Web lists-archives.com

Re: [PATCH] userdiff: two simplifications of patterns for rust

Am 30.05.19 um 20:59 schrieb Ævar Arnfjörð Bjarmason:
> On Thu, May 30 2019, Johannes Sixt wrote:
>> - Do not enforce (but assume) syntactic correctness of language
>>   constructs that go into hunk headers: we only want to ensure that
>>   the keywords actually are words and not just the initial part of
>>   some identifier.
>> - In the word regex, match numbers only when they begin with a digit,
>>   but then be liberal in what follows, assuming that the text that is
>>   matched is syntactially correct.
> I don't know if this is possible for Rust (but very much suspect so...),
> but I think that in general we should aim to be more forgiving than not
> with these patterns.

The C/C++ pattern is actually very forgiving in the hunk header pattern:
It takes every line that begins with an un-indented letter. That works
very well in in C because C does not have nested functions and it is
typical that the function definition lines are not indented. But that
breaks down with C++: indented function definitions are very common;
they happen inside class and namespace definitions. Such functions are
not picked up, and we live with that so far (at least, I do).
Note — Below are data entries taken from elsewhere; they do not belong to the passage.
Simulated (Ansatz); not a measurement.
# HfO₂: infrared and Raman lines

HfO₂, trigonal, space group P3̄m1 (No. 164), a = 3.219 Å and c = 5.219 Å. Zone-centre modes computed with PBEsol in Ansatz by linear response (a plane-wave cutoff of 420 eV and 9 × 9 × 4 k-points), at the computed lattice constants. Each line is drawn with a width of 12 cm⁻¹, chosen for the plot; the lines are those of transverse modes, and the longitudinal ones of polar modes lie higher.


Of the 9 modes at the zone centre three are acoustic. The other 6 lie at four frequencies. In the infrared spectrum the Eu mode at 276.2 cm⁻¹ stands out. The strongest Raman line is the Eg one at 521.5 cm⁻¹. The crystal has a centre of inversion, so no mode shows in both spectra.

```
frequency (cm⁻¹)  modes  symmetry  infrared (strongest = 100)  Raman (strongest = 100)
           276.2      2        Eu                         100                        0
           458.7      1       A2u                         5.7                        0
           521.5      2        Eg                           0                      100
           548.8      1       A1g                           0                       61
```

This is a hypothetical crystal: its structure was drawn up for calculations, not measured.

> Because, as the history of userdiff.c shows, new keywords get introduced
> into these languages, and old git versions survive for a long time. If
> the syntax is otherwise fairly regular perhaps we don't need to hardcode
> the list of existing keywords?

We are talking about (1) hunk header lines (not something really
important) and (2) programming languages: new keywords don't pop up
every month. Granted, inventing new languages is en vogue these days.
But really, I mean, WTH?

Having available keywords to recognize hunk header candidates helps a
lot. I thought long about a possible pattern for C++, but I gave up,
because the language is so rich and there are no suitable keywords.

-- Hannes